This weekend I was reading the blog of the poet Julianna Baggott, who also writes novels and young adult fiction under the pen names Bridget Asher and N. E. Bode, and I realized that nobody should waste time reading my blog. You all ought to just go over there and read hers. Really.
For example, this weekend Baggott published a post entitled When Do You Sleep. The Truth about being a best-selling author of 17 books and mother of 4 kids (see, right there you know you should be over at her blog, not here at the author-of-one-chapbook-and-one-not-best-selling-book-and-mother-of-only-two's blog), in which she gives specific advice about how to make time for writing which includes timing your caffeine consumption, writing through exhaustion, and noticing patterns of what gets you fired up to write so that you can replicate these conditions later. Plus plenty more specific tips (compared to the one tip I have of not wearing your glasses in the house so you don't see the dust) for finding extra minutes to write. Stop reading my blog right now and go over there and read hers.
So I keep POSING QUESTIONS about how to write better (like asking how to harness your unconscious to write for you and how to write when you are not writing) but Baggott ANSWERS those questions in her post entitled Efficient Creativity. How to Write While Not Writing and Other Tips. Quoting Norman Mailer:
"Over the years, I’ve found one rule. It is the only one I give on those occasions when I talk about writing. A simple rule. If you tell yourself you are going to be at your desk tomorrow, you are by that declaration asking your unconscious to prepare the material. You are, in effect, contracting to pick up such valuables at a given time. Count on me, you are saying to a few forces below: I will be there to write." (The Spooky Art: Some Thoughts on Writing, Random House, 2003)

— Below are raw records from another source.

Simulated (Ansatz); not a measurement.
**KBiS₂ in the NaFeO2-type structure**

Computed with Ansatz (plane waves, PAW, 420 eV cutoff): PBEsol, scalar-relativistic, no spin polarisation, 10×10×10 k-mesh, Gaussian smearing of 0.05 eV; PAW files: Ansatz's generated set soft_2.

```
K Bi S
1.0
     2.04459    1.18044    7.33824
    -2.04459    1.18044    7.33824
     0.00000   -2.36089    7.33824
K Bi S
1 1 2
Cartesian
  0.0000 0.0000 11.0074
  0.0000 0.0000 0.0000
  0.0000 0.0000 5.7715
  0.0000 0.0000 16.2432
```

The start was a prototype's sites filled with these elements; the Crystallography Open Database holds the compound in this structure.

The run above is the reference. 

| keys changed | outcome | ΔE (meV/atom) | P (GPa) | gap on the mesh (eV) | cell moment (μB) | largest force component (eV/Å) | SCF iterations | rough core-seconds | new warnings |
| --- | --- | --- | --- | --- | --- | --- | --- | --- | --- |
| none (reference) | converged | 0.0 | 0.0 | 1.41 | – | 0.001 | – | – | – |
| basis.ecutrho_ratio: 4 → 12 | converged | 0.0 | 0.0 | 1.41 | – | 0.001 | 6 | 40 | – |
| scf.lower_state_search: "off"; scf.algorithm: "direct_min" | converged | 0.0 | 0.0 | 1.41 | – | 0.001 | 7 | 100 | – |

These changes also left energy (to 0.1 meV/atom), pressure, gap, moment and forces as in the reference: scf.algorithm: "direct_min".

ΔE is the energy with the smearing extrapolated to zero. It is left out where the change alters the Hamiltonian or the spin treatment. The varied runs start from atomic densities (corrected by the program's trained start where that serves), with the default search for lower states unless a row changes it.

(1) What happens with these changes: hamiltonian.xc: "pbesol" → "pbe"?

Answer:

Baggott goes on to give specific tips, including reading through a list of characters (she's talking about writing fiction here) on mornings when you aren't going to or can't write first thing, so that they are your mind's companions during the day, giving you a jump start when you finally do sit down to write. This can work for poetry just as well. First thing in the morning, or before bed last thing at night, read through the poem you are working on and let your unconscious do some of the work.
Follow Mailer's tip and make an appointment with yourself to write. Trust in your unconscious to prepare something for you in the meantime.
And most of all, stop reading this blog, and go read Baggott's, or read Mailer, or better yet, just go write!
(Oh, and Julianna Baggott offers a free pdf download of her first book of poetry, This Country of Mothers (Southern Illinois University Press) here, if you scroll about halfway down the page. This will inspire you to purchase her other collections of poetry, Compulsions of Silkworms and Bees (Pleiades Press, distributed by LSU Press), and Lizzie Borden in Love: Poems in Women's Voices (Southern Illinois University Press)).
Now, seriously, stop reading this blog!